Under normal circumstances 5 MW is not a big load compared to the load normally present in the grid. For example a train leaving a train station may easily exceed this. For comparison: In 2019 the power generation capacity in Germany was about 200GW with Germany being part of a huge synchronous grid covering almost the whole of Europe with a generation capacity of moren than 600GW (more information in the wikipedia: https://en.wikipedia.org/wiki/Synchronous_grid_of_Continental_Europe) - in this context 5MW is trivial and the change in frequency or voltage from that load will not be noticable.

The voltage and - actually more important - the frequency are monitored constantly and when they exceed certain thresholds generators will be added or removed from the grid or controllable loads will be added or removed.

Grid operators have many ways to adjust the load and generation in the grid. For example pumped-storage plants can provide or consume a huge power within seconds to keep the frequency stable. Once the frequency drops below a certain value rolling blackouts will occur and cities and wherever possible industrial plants will be shut down to prevent a total blackout.

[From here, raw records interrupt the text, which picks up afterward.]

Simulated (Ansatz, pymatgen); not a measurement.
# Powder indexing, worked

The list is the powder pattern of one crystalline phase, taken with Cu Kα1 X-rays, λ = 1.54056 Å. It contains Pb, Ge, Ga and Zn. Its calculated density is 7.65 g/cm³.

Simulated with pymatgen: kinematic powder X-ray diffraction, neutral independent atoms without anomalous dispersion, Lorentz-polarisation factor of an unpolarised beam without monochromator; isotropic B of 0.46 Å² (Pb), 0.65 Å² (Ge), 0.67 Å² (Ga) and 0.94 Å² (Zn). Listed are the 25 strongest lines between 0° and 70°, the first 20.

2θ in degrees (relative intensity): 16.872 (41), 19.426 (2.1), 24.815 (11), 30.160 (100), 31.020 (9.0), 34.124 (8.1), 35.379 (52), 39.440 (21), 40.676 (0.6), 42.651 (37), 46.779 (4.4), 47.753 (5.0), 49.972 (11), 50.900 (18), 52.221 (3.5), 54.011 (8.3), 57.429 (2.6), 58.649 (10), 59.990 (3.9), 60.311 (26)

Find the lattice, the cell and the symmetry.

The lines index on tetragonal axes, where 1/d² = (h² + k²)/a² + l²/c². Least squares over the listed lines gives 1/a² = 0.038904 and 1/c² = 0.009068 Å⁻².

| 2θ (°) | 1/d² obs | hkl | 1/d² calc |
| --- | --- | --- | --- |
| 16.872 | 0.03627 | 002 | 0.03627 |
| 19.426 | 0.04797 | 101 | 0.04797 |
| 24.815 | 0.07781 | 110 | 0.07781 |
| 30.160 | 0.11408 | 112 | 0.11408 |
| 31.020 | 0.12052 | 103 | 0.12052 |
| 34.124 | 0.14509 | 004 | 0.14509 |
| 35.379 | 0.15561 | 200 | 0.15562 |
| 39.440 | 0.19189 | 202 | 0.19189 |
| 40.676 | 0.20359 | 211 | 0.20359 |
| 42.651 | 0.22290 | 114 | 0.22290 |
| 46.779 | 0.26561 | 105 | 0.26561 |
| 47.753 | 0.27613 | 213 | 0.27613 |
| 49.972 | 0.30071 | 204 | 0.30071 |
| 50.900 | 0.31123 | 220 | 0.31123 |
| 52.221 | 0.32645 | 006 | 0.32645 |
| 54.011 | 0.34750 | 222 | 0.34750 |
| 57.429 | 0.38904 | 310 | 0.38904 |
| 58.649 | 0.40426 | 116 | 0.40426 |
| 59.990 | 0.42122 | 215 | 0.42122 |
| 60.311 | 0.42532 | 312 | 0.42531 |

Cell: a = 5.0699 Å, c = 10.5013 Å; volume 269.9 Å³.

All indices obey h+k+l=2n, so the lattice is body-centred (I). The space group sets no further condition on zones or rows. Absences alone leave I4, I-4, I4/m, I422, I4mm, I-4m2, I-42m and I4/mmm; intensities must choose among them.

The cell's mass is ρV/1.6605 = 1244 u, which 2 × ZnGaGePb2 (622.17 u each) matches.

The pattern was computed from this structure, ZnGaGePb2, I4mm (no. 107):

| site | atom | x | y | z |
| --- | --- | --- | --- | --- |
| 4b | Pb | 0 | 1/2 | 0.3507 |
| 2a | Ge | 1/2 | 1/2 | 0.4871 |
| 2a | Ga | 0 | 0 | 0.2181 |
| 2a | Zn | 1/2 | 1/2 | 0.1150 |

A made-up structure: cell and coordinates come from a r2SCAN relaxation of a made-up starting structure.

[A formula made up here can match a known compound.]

Big loads of several dozen or hundreds of Megawatts are mostly controllable by the grid operators so they can stabilize the grid. Aluminium huts e.g. have a load of several hundred Megawatts and have to be scheduled with the grid operator to be turned on or even off.

You can actually see periodic drops in frequency of the Swiss train grid every hour at minute 00 since that is when a lot of trains are leaving the stations.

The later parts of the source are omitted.